The United States is threatening to attack Syrian President Bashar al-Assad’s regime for a third time should it use chemical weapons in an assault on the northwestern province of Idlib, marking a significant shift in strategy after months of indications that the United States would soon pull out of the conflict.

In the most explicit warning to date, U.S. President Donald Trump’s national security advisor, John Bolton, said Monday that the United States and its British and French allies had agreed that another use of chemical weapons by the Syrian government would trigger a significant escalation, compared to previous airstrikes.

“We’ve tried to convey the message in recent days that if there’s a third use of chemical weapons, the response will be much stronger,” Bolton said after a policy speech in Washington.

The U.S. has attacked the Syrian government twice in the last two years in response to the regime’s use of chemical weapons, and both attacks were clearly illegal under the Constitution and the U.N. Charter. A third attack would be just as illegal. The fact that the U.S. has to keep striking and threatening the Syrian government tells us that previous strikes have been ineffective, and that means that additional strikes would likely be no better.

Bolton’s statement suggests that this third attack would be a significantly larger one than the previous two. If that’s the case, it runs an even greater risk of setting off a wider conflict with Syria, Iran, and Russia. The danger with each new attack is that our leaders may mistake forbearance by the Syrian government and its allies for an unwillingness to strike back, and so each time that the regime and its patrons don’t respond to an attack our leaders wrongly assume that they can keep attacking without consequence. One of these times they are going to be wrong about that, and the U.S. will find itself stumbling into a bigger conflict than it bargained for. The U.S. has nothing at stake in Syria that warrants taking that risk.

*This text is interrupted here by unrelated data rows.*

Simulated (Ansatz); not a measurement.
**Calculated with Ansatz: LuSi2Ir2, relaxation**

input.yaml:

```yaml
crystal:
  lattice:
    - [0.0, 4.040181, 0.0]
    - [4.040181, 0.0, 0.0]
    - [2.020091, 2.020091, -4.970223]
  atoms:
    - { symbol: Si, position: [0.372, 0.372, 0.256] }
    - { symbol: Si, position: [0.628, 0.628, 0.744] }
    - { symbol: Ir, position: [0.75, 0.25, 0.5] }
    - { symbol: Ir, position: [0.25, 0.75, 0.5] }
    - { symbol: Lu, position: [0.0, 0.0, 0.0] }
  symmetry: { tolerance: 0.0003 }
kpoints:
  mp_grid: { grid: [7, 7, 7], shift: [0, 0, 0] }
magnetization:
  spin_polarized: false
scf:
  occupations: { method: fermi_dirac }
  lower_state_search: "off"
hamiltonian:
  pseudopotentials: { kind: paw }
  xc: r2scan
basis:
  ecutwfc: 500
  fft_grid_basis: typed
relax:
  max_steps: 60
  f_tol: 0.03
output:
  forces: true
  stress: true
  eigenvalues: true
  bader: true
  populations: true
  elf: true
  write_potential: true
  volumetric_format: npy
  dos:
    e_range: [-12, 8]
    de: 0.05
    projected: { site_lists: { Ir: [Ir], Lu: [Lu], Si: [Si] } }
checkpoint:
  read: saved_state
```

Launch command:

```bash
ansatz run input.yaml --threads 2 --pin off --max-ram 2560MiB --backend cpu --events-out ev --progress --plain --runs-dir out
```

It is not the responsibility of the U.S. government to police the Syrian civil war. Our military has no business operating inside Syria or keeping American forces on Syrian territory. Attacking the Syrian government exposes U.S. forces in Syria to potential reprisals, and it serves no American security interests. The Trump administration doesn’t have a legal justification for what it has done in the past, and that is why it has refused to tell Congress how it thinks its previous attacks on Syria are justified. It isn’t telling Congress these things because it has nothing credible to offer and everyone knows it. The Trump administration would be wrong to launch more airstrikes on the Syrian government, and it has absolutely no authority to do so under the Constitution. There is likewise no justification for committing acts of war against the Syrian government when it is completely unrelated to self-defense.